Russell and Powell power the Knight Riders into the MLC 2026 final
The Los Angeles Knight Riders held their nerve for a seven-run win over the table-topping San Francisco Unicorns in Oakland to reach their first Major League Cricket final.
Jul 16, 2026
The San Francisco Unicorns spent the whole Major League Cricket league stage looking like the team to beat. It took the Los Angeles Knight Riders one night at the Oakland Coliseum to remind them that the table counts for nothing once the playoffs start. The Knight Riders posted 187 for 3 and then squeezed the Unicorns for 20 overs, holding on for a seven-run win that books them a direct passage into the MLC 2026 final.

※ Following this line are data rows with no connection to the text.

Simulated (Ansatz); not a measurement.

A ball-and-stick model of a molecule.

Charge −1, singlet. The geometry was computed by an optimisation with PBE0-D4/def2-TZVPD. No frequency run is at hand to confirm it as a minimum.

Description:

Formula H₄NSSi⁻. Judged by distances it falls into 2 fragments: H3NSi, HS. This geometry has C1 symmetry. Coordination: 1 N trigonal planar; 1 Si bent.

It is a first final for a Knight Riders side that has spent three seasons as also-rans in the American competition, and it came on the back of the two names their whole campaign has leaned on. Andre Russell finished unbeaten on 62 and Rovman Powell was there alongside him on 50 not out, a Caribbean double act that turned a decent total into an awkward one in the closing overs.
Russell and Powell take over at the death
For a while it looked like the Unicorns had the game where they wanted it. Their bowlers kept the Knight Riders honest through the middle overs and the required tempo was still to come. Then Russell and Powell got going. The pair are made for exactly this phase of a T20 innings, all bat speed and clean hitting, and once they found their range the Unicorns had no obvious answer. Both were still unbeaten at the end, having dragged Los Angeles up to 187 for 3 from a position that had promised less.
A total in that range was never going to be a stroll to defend on a good Oakland surface, but it gave the Knight Riders’ bowlers something to bowl at. That was the difference in the end. San Francisco kept wickets in hand and stayed in touch for much of the chase, yet the boundaries dried up when they most needed them and the equation crept out of reach.
Unicorns fall just short
The Unicorns closed on 180 for 4, seven runs adrift with their innings run down to the final ball. For the team that had topped the table and been the tournament’s most consistent, it was a chastening way to be reminded how fine the margins are in knockout cricket. They had wickets in the shed and the batting depth to go again, but the surge never quite arrived.
The consolation for San Francisco is that a single defeat has not ended their tournament. As the higher-placed side beaten in the Qualifier, they drop into the Challenger rather than out of the competition, and a win there would still take them to the final. Their opponents in that match will be whoever comes through the Eliminator between Washington Freedom and MI New York.
A shortcut to the title decider
For the Knight Riders, the reward is the cleanest route available. They now sit and wait while the other three sides scrap over the second final berth, their own place already secured with the Saturday showpiece at Oakland to come. A few days of rest for a bowling attack that has done plenty of work, and a settled batting order built around two of the most destructive finishers in the format, is not a bad way to approach a final.
San Francisco will feel they remain the stronger team across a full season, and the Challenger gives them the chance to prove it. But knockout cricket rewards whoever holds up best on the night, and on this night that was the Knight Riders.